Thursday, September 27, 2018

Travel Back in Time, Through the Mountains of France & Around the World with Robert Louis Stevenson


[NOTEThis article contains a lot of beautiful, but sometimes complex, prose. If you'd prefer to listen to, rather than read, this material, click here. You'll get my audio narration which you can easily download and play at your convenience.]
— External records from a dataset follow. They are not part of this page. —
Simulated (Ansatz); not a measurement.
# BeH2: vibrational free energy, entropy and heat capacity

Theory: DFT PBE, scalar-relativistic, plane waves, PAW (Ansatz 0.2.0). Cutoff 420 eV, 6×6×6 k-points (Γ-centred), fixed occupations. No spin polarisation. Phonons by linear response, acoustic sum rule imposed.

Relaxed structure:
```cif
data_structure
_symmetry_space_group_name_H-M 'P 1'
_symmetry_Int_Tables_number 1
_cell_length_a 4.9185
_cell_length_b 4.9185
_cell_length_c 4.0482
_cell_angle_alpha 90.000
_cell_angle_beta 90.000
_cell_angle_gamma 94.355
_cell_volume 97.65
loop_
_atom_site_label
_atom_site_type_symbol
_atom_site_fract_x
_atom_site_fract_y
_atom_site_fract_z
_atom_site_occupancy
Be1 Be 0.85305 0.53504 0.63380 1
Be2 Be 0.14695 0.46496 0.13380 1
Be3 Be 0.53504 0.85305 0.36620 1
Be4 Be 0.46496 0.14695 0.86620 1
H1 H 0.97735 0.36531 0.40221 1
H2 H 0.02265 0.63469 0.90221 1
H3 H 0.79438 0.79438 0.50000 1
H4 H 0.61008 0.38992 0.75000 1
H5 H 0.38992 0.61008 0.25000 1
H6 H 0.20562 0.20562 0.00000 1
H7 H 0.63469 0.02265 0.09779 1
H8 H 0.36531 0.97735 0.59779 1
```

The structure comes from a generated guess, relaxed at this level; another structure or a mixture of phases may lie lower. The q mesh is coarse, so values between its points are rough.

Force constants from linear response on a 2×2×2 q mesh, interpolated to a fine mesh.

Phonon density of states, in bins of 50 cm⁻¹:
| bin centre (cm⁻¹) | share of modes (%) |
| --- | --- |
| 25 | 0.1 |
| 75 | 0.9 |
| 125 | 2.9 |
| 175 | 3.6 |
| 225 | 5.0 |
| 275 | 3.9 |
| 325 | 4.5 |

From a Brilliant Writer, Brilliant Travel Essays


What do you get when one of the best writers of all time sets out on a personal odyssey with a donkey and documents his travels?  You get delicious prose like the paragraph below, describing a night under the stars in the Cévennes mountains in France, circa 1859:

"Night is a dead monotonous period under a roof; but in the open world it passes lightly, with its stars and dews and perfumes, and the hours are marked by changes in the face of Nature.  What seems a kind of temporal death to people choked between walls and curtains, is only a light and living slumber to the man who sleeps afield.  All night long he can hear Nature breathing deeply and freely; even as she takes her rest, she turns and smiles; and there is one stirring hour unknown to those who dwell in houses, when a wakeful influence goes abroad over the sleeping hemisphere, and all the outdoor world are on their feet.  It is then that the cock first crows, not this time to announce the dawn, but like a cheerful watchman speeding the course of night.  Cattle awake on the meadows; sheep break their fast on dewy hillsides, and change to a new lair among the ferns; and houseless men, who have lain down with the fowls, open their dim eyes and behold the beauty of the night."
-- from Travels With a Donkey in the Cévennes, "A Night Among the Pines," by Robert Louis Stevenson

Author of such timeless classics as Treasure Island, The Strange Case of Dr. Jekyll and Mr. Hyde and A Child's Garden of Verses, Robert Louis Stevenson also created some not-so-famous travel treasures that you can enjoy, absolutely free, as ebooks from Project Gutenberg. Why should you read these lesser-known Stevenson creations? Because they'll take you back in time and all over the planet and hold a magnifying glass to a world of simple things that are also complex and wondrous when seen through Stevenson's eyes. Like travel itself, the experience of reading these can't help but broaden your perspective and deepen your empathy.

Some Teasers


Below are a few of my favorite passages from a couple of these works, along with links to the Project Gutenberg page where you can download the complete work in a suitable format for your particular e-reader. I hope these fragments inspire you to get the rest of the work from Gutenberg and settle in for your own slow, conscious journey back in time and around the world.

Why travel? 

"I travel for travel’s sake.  The great affair is to move; to feel the needs and hitches of our life more nearly; to come down off this feather-bed of civilisation, and find the globe granite underfoot and strewn with cutting flints.  Alas, as we get up in life, and are more preoccupied with our affairs, even a holiday is a thing that must be worked for.  To hold a pack upon a pack-saddle against a gale out of the freezing north is no high industry, but it is one that serves to occupy and compose the mind.  And when the present is so exacting, who can annoy himself about the future?" from Travels With a Donkey in the Cévennes, "Cheylard and Luc"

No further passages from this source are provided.